To bump their home record above .500, the Dream will have to do so at an unusual time for a weekday: noon. Though they will have to contend with the early tip-off to accommodate a "Kid's Day" promotion, the Dream's star guard-forward, Angel McCoughtry, was not concerned.
"Basketball is basketball," she said. "It doesn't matter what time it is. You still have to go out and play."
Meadors shared McCoughtry's thoughts, downplaying that the start time would pose problems. What Meadors didn't like was that her team lost a day to prepare for the Fever. After a 10-point win at New York Sunday, the Dream could not make it back to Atlanta until Monday, costing them the chance to walk-through the Fever's offensive and defensive systems. Instead, the team studied Indiana's film.
One positive is that McCoughtry said her left knee sprain is "feeling a lot better" than last week. She also admitted that the injury may have been a blessing in disguise, since extra conditioning work has her in better shape than before. And it's helped buttress her skills on the court as well.
"Honestly, if I hadn't hurt my knee, I wouldn't have been doing all that extra work I've been doing now," she said, "and it's really improving my game."

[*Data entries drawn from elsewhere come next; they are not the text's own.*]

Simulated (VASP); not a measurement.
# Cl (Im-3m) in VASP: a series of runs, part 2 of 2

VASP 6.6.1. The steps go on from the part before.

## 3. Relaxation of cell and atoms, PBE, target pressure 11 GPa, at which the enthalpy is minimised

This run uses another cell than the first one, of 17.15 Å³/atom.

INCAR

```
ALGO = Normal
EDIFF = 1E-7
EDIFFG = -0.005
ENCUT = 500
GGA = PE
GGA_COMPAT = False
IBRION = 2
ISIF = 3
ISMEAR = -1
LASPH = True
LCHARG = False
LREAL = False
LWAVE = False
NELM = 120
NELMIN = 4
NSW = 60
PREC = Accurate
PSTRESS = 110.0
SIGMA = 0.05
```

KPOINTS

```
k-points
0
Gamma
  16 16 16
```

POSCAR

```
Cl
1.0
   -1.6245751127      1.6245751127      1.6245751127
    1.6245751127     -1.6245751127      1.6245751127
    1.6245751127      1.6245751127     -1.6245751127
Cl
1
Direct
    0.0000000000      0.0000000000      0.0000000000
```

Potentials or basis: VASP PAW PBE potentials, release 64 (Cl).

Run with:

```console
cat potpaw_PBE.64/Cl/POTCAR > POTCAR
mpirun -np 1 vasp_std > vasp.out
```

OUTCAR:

Dream to stay active despite Olympic break
Just because McCoughtry and Meadors will head off to London to join the U.S. Olympic team doesn't mean the rest of the Dream will sit around and await their return. Meadors said the rest of the team will be involved in community relations during the four-week Olympic break.
According to Meadors, the WNBA allows half of the team's players to go on vacation for the first week while the rest remain in Atlanta for community events and individual training. The halves then switch roles the following week. The final two weeks will include preparation for resuming regular-season play. The Dream's first game after the break will be at Chicago on Aug. 17.